So how do Garcetti’s cultural proxies get around this problem? Allow me to draw another analogy. Astronomers concocted a term to encapsulate the set of conditions needed for a given pocket of space to support life on a planet hovering inside it. They call it “the Goldilocks zone.” (OK, technically they call it the “circumstellar habitable zone” in the lab, but they use the other term when they’re addressing the rest of us.) I’m simplifying the definition here, but the general idea is that said planets must have just the right amount of atmospheric pressure and must absorb just the right amount of radiant energy from a nearby star for water to remain there. Not too hot, not too cold. Similar to the world we know, and yet just different enough that the possibilities become tantalizing.

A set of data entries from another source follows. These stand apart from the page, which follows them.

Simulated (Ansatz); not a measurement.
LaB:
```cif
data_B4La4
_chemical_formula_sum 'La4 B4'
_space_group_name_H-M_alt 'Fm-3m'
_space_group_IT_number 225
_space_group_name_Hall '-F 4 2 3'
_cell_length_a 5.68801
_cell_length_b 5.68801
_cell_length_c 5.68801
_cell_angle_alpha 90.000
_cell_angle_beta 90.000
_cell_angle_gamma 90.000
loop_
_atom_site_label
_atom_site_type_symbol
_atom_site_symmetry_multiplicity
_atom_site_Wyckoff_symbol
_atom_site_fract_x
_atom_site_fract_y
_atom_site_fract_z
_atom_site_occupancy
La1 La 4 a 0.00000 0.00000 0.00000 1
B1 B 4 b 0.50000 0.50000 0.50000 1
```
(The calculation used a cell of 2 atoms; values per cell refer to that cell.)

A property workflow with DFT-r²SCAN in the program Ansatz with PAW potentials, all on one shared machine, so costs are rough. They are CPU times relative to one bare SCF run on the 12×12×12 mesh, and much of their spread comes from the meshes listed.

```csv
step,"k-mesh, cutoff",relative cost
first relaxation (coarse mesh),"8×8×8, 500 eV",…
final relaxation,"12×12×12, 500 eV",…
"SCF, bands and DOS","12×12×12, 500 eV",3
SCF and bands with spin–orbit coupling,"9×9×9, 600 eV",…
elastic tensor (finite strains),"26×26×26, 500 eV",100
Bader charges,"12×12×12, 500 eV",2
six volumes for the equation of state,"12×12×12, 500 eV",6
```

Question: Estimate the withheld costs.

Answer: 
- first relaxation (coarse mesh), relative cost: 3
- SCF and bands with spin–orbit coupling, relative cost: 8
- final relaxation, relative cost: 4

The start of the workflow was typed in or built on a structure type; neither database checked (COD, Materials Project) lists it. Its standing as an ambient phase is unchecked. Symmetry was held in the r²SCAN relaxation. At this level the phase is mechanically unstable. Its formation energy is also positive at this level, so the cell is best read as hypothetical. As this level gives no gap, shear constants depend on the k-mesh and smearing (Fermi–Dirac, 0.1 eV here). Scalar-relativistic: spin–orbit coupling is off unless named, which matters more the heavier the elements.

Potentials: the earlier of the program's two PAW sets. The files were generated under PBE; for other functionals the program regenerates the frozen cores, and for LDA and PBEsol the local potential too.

There’s a Goldilocks zone for public artworks and non-profit giving, too. A project only has a fighting chance for private funding if it’s both “safe” and substantial enough that a private donor would want to attach her name to it, but not so controversial or monumental that it raises the specter of public backlash or unattainability.
This is no easy feat. Garcetti unwittingly revealed as much in the examples he spooled out in his remarks on Tuesday. They included “cultural attractions at [LAX] and at Metro rail stops,” the facades of city buses, and the structures of cell phone towers. I suspect that all of these would be relatively hard sells to the types of high net worth individuals and corporations that the mayor implies are crucial to the initiative’s success. How excited is anyone with a sterling reputation likely to be about sponsoring the paint job on a bus, no matter how creative it may be? As an example, twelve LA Metro buses received the artistic treatment from John Baldessari as part of a larger campaign by the nonprofit Los Angeles Fund for Public Education last year. They were set to operate for about a month, then slough off their temporary skin and revert to their typical look. The Baldessari fleet seems to have gone quietly into that good night as scheduled; I can’t find evidence of any groundswell of support for it to remain in operation. Does that suggest this level of public project sufficiently stimulates donors? More importantly, does a collection of artist-branded buses really move the needle on the city of Los Angeles’s reputation as an arts powerhouse? Both ideas feel dubious to me.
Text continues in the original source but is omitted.